Short-Bio: Ramon Lopez

Ramon E. Lopez received his B.S. in Physics in 1980 from the University of Illinois, and his Ph.D. in Space Physics in 1986 from Rice University.  He is currently a Professor in the Department of Physics at the University of Texas at Arlington (UTA) where he leads a research group that is working in both space physics and science education.  Dr. Lopez is the author or co-author of over 110 peer-reviewed publications, as well as the popular science book "Storms from the Sun."  Dr. Lopez was one of the Co-Chairs of the writing team that produced the Next Generation Science Standards, and he has won numerous awards for his work in both space physics and science education.  Dr. Lopez is a Fellow of the APS and the AAAS.

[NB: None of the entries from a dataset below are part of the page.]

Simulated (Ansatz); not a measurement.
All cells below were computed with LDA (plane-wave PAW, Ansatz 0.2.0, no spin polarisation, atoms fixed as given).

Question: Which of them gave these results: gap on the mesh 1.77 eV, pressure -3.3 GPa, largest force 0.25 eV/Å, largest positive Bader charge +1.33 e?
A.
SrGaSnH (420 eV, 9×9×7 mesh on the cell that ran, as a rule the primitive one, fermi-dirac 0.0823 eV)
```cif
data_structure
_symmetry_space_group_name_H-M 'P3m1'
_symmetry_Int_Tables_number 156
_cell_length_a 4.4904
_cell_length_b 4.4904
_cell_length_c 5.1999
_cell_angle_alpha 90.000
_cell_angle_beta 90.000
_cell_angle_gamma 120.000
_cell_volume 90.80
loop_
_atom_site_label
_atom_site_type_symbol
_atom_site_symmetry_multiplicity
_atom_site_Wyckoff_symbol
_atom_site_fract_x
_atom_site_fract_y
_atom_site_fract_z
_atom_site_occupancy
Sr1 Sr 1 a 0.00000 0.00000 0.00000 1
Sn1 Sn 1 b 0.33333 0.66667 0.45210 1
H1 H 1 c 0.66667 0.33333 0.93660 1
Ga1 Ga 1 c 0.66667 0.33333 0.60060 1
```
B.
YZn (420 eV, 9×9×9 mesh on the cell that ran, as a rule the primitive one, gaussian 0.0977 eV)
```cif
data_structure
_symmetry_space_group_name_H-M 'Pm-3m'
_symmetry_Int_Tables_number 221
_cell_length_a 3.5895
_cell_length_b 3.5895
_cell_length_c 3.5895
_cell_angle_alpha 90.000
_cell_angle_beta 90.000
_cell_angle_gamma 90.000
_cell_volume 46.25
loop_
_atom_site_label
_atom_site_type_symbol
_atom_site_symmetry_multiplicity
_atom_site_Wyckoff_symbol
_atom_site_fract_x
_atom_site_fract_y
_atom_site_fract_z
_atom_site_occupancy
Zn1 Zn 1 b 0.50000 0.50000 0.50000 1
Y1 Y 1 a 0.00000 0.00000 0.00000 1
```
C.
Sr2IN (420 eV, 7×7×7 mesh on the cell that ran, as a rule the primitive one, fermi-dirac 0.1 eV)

Title: Multidimensional Learning: The vision of the Framework for K-12 Science Education

In 2011, the National Research Council Released "A Framework for K-12 Science Education: Practices, Crosscutting Concepts, and Core Ideas", which is the foundation for the creation of the Next Generation Science Standards (NGSS).  The Framework organizes science education into the Disciplinary Core Ideas, Science and Engineering Practices, and Crosscutting concepts, while the NGSS weaves these three dimensions into a set of performance exactions for students.  In this talk I will discuss how multidimensional learning is envisioned in the Framework, and how this plays out in the NGSS.  I will also discuss some ideas regarding how this vision can be reflected in classroom instruction.